Maxroll Calculator
Estimate your item roll quality, chance to improve, chance to hit a target, and expected value after rerolls.
This tool assumes each reroll is a uniform random roll over discrete values from minimum to maximum with a fixed step size, and that you keep the best result.
Tip: If your game only rolls whole numbers, keep step size at 1.
What Is a Maxroll Calculator?
A maxroll calculator helps you make better reroll decisions in loot-heavy games. When an affix can roll anywhere between a minimum and maximum value, it is easy to guess wrong about your real odds. This calculator turns that guesswork into concrete probabilities.
Instead of asking, “Should I keep rolling?” in the abstract, you can answer practical questions:
- How good is my current roll as a percentage of the possible range?

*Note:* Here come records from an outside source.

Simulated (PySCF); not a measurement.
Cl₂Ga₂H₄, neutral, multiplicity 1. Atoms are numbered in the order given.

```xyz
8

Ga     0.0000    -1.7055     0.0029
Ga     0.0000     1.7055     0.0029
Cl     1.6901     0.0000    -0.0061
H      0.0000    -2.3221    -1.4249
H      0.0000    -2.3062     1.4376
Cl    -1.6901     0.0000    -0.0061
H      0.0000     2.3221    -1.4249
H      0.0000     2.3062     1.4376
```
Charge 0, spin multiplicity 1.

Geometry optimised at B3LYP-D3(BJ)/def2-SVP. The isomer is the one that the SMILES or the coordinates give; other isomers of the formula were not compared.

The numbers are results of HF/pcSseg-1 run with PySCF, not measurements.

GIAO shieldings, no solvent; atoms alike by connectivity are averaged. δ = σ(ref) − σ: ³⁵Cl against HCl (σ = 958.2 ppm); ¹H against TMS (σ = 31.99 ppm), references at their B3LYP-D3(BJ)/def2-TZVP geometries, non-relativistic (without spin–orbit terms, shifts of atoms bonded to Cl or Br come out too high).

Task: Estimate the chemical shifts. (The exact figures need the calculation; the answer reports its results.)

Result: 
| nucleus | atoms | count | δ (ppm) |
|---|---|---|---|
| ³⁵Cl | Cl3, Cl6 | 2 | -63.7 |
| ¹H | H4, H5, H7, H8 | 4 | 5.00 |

- What is my chance to improve if I spend my remaining rerolls?
- What is my chance to hit a target value that matters for my build?
- How many rerolls are likely needed to reach my desired confidence level?
How This Maxroll Calculator Works
1) Roll space and quality
The calculator first builds the set of possible roll outcomes using: minimum, maximum, and step size. Example: min 10, max 30, step 1 means there are 21 equally likely values.
Current roll quality is computed by position in that roll space, so you can compare values across different item ranges.
2) Probability of improvement
Improvement odds are based on the probability that at least one future reroll lands above your current value. If your current roll is already near cap, this probability can be surprisingly low even with multiple attempts.
3) Target and perfect-roll probability
The calculator also estimates the chance to land at or above a target roll, plus the chance to hit the perfect max value. This is especially useful when a breakpoint matters (for example, attack speed, cooldown threshold, or damage scaling tier).
4) Expected best roll after rerolls
Rerolls have an opportunity cost. The expected best roll metric tells you the average outcome you should anticipate over many similar attempts if you keep the best result each time.
Practical Uses for ARPG and Loot-Based Games
Tempering and enchanting decisions
In games with limited reroll currency, this tool helps determine whether your resources are better spent chasing one near-perfect affix or upgrading multiple weaker pieces.
- If chance to improve is high and expected gain is meaningful, rerolling is usually justified.
- If chance to improve is low and expected gain is tiny, locking your current roll may be smarter.
- If your target is only useful at very high confidence, you may need to save more materials first.
Build planning and breakpoint hunting
Sometimes a roll is “good enough” only if it crosses a specific target. The target probability output lets you decide whether to keep investing now or shift focus to another slot that gives more reliable power per resource spent.
Tips to Get Better Results
- Use accurate step size: many systems roll in fixed increments, not continuous decimals.
- Set realistic targets: chasing perfect rolls on every slot is usually inefficient.
- Track your currency: evaluate expected gain per reroll resource, not just raw probability.
- Prioritize impact: reroll high-impact affixes first (main stat, key multipliers, breakpoints).
- Stop at diminishing returns: once your odds flatten, resources are often better used elsewhere.
Common Mistakes Players Make
- Overvaluing one lucky screenshot and undervaluing long-run expected outcomes.
- Confusing “possible” with “probable,” especially for perfect max rolls.
- Ignoring that each additional reroll often gives less marginal benefit than the previous one.
- Rerolling high-quality items when another slot has much easier upgrades.
Frequently Asked Questions
Does this guarantee I will hit my target?
No. It gives probability, not certainty. Even high-probability outcomes can fail in short runs, and low-probability outcomes can happen early.
Why do I need step size?
Because roll systems are usually discrete. A range of 10 to 30 with step 1 behaves differently than 10 to 30 with step 0.5.
Can I use this outside ARPG games?
Yes. Any scenario with bounded random rolls and repeated attempts can use this framework, including crafting systems, stat rerolls, and upgrade rolls.
Bottom Line
A good maxroll calculator helps you play smarter, not just harder. By understanding improvement odds, target confidence, and expected outcomes, you can spend rerolls where they actually move your build forward.